Personal growth by Brandon Dudley

Brandon Dudley is a former Editor-in-Chief of The Retriever (’02-’03). He is now a writer who teaches high school English in Maine.

My four years at The Retriever Weekly were marked by a number of incredible, positive moments and I think of them often now, well over a decade later. But it’s the mistakes I made there that I think of most often, one in particular. It was a typical Monday production day during my first year of college—long days editing proofs bleeding into a late night going over edits and corrections with the page designers, tightening up headlines and writing last-minute captions. Those days were hectic but invigorating and always included stress- or exhaustion-induced jokes, most too stupid or filthy to print in the pages we were there to create.

I was looking over the shoulder of a page designer, writing a caption for the men’s soccer photo. In it, two players hugged, celebrating a victory. I pointed to it and said “What fags.”

Nate, one of the photographers, was sitting next to me and he cringed and grew quiet. My face flushed as I mumbled an apology.

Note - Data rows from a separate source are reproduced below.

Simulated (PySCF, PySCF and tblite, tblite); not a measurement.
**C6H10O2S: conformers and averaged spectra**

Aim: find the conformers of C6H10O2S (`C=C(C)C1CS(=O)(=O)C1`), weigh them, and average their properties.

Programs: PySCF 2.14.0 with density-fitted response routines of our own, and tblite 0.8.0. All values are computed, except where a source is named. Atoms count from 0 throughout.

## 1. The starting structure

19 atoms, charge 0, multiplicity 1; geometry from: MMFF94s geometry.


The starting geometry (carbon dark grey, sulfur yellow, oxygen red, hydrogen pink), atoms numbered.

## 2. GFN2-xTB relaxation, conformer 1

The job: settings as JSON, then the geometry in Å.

I knew, hypothetically, that the words I wrote and said could have power. Nate was the first gay guy I’d ever really been friends with. I’d grown up in a small, conservative town, in a Southern Baptist church that taught that being gay was a sin. I’d grown up hearing “fag” and other slurs thrown around all the time. I’m not sure I ever really questioned it before that night, when I witnessed the hurt it created.

That moment didn’t cause some magical overnight transformation. I said and did and wrote a number of stupid things after that. But that moment started the long work of questioning my beliefs and prejudices. The vast array of people that I worked with at TRW, people I’m still proud to know and call friends, helped me continue that hard work and helped me grow into a drastically different person by the time I graduated.

During my time, TRW was a place that did a lot of good. We shed light on a number of major issues on campus, were a source of news and entertainment and we helped craft the campus identity. But it was also a place where a motley, diverse group of young people had the chance to make mistakes, in real life and in print. Maybe that’s where the true value of TRW lies: as an institution that gives young people the opportunity to screw up and be held responsible, each mistake and correction taking them one step closer to adulthood, to accountability and to tolerance. My fellow staff members pushed me forward in ways I never expected and changed me in ways I could never have anticipated. I’m sure so many others can say the same thing.

So, I think often of that night and I cringe even now, more than fifteen years later. But I also cringe to think of the person I would be if not for that place on that night, that opportunity to screw up and that opportunity to grow.